Scary Movie (The Hidden Friedman)
Tom Friedman is about as fed up with sequels as I am with his latest column, Iraq II or a Nuclear Iran (fully available to Times Select subscribers)--in which he chooses the more challenging path rather than the retread:
While I know the right thing is to keep all our options open, I have zero confidence in this administration's ability to manage a complex military strike against Iran, let alone the military and diplomatic aftershocks.
As someone who believed — and still believes — in the importance of getting Iraq right, the level of incompetence that the Bush team has displayed in Iraq, and its refusal to acknowledge any mistakes or remove those who made them, make it impossible to support this administration in any offensive military action against Iran.
I look at the Bush national security officials much the way I look at drunken drivers. I just want to take away their foreign policy driver's licenses for the next three years. Sorry, boys and girls, you have to stay home now — or take a taxi. Dial 1-800-NATO-CHARGE-A-RIDE. You will not be driving alone. Not with my car.
If ours were a parliamentary democracy, the entire Bush team would be out of office by now, and deservedly so. In Iraq, the president was supposed to lead, manage and hold subordinates accountable, and he did not. Condoleezza Rice was supposed to coordinate, and she did not. Donald Rumsfeld was supposed to listen, and he did not. But ours is not a parliamentary system, and while some may feel as if this administration's over, it isn't. So what to do? We can't just take a foreign policy timeout.
[...]
So if our choice is another Rummy-led operation on Iran or Iran's going nuclear and our deterring it through classic means, I prefer deterrence. A short diplomatic note to Iran's mullahs will suffice: "Gentlemen, should you ever use a nuclear device, or dispense one to terrorists, we will destroy every one of your nuclear sites with tactical nuclear weapons. If there is any part of this sentence you don't understand, please contact us. Thank you."
Do I wish there was a third way? Yes. But the only meaningful third way would be to challenge Iran to face-to-face negotiations about all the issues that divide us: Iraq, sanctions, nukes. Such diplomacy, though, would require two things.

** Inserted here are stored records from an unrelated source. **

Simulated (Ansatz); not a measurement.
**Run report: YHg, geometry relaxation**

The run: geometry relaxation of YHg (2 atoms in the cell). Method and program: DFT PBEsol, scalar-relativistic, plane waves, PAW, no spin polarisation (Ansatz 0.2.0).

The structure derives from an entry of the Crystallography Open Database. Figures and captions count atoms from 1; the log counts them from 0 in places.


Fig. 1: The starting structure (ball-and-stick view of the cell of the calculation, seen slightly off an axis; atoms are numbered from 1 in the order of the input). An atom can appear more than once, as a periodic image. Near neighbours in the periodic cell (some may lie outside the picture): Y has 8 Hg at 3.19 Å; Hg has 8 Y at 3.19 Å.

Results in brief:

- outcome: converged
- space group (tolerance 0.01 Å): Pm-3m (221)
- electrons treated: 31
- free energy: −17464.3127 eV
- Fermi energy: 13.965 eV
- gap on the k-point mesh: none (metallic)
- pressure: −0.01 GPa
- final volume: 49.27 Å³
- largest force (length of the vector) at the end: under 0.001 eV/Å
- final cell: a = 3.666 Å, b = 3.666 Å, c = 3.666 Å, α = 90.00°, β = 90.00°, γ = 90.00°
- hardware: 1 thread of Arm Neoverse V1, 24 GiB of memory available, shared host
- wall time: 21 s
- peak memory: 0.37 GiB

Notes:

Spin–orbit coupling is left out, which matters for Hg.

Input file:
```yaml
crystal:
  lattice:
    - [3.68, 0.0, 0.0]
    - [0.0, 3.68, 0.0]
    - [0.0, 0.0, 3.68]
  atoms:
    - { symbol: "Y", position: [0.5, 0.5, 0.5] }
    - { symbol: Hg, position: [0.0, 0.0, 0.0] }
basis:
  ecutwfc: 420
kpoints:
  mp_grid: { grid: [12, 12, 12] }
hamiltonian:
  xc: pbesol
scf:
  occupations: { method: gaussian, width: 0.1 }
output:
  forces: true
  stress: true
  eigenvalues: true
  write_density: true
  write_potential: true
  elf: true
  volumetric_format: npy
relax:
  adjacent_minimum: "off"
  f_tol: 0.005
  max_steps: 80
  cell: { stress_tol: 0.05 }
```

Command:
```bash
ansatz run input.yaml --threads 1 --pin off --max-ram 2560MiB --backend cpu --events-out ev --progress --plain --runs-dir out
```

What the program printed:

First, the Bush team would have to make up its mind on something that has divided it for five years: Does it want a change of regime in Iran or a change of behavior? If it will settle only for regime change, then diplomacy has no chance. The Iranians will never negotiate, and our allies will be wary of working with us.
Second, if the Bush team is ready to live with a change in Iran's behavior, diplomacy has a chance — but only if it has allies and a credible threat of force to make the Iranians negotiate seriously. The only way Iran will strike a grand bargain with the U.S. is if it thinks America has the support at home and abroad for a military option (or really severe sanctions.)